Showing posts with label names. Show all posts
Showing posts with label names. Show all posts

Thursday, December 03, 2009

On names

Currently, I'm percolating a couple of stories in my head. One of them is set in the Mad, Bad & Dangerous/Almost Human world, and features a demirep heroine and a rather shady hero. She has a name--Elena--but he doesn't.

Why do I have more trouble naming male characters than female? Perhaps because there's a broader range of heroine characteristics, and names to suit, than there are male. I've written heroines who were short or tall, thin or voluptuous, bright or sharp or sweet (well, maybe not that sweet) or clever or clumsy or beautiful or shy. Whereas my heroes tend, broadly, to fall into the tall, muscular, smart, handsome, handy-with-a-weapon and handy-with-a-quip category.

And there are only so many names to suit them. Why is it that I can write a heroine with a daft name and let her grow into it, but can't quite do the same for my heroes? Although I have been known to give them embarrassing names they tend not to use (Tanner, who turned up in Almost Human, is universally known by his surname since he hates being called Leander).

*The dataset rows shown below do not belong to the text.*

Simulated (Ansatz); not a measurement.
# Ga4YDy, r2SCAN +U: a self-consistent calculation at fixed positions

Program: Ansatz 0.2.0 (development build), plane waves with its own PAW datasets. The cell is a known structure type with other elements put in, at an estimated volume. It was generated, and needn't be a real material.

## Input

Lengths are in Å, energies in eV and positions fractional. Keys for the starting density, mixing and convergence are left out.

Who was it who said the true test of literary worth was whether a man could name a kitten? I've named eight, and they've all grown into their names. Here's a hint: if you want to turn your male cat gay, call him Tinkerbell (I was six, and I thought he was a girl anyway). I named the next male cat Spike, in an attempt to make him manly, but he turned out to be incredibly beautiful, deadly in a rather elegant way, but really rather fond of his creature comforts and secretly loves his mummy. I realised I'd named him after my favourite vampire--well, he has white hair and eyes that are both yellow and blue--and he'd taken on extra characteristics too. Or maybe I'm just projecting.

His name is Spike. And yes, I seriously considered calling my black kittens Angel and Drusilla.

But back to character names. Some are just overused--the old Predator+Geographical Feature title for a hero (Hawksmoor, Wolfsea, Hipporiver etc). I confess I did once name a werewolf character Wolfe, and gave him a werecat heroine called Kat, but I was being ironic. Honest.

The problem with this guy is that he's a shapeshifter (well, he's a Nasc, if anyone's been reading Almost Human), and his animal is an eagle, or a hawk, or some other kind of raptor. I need a name that fits him.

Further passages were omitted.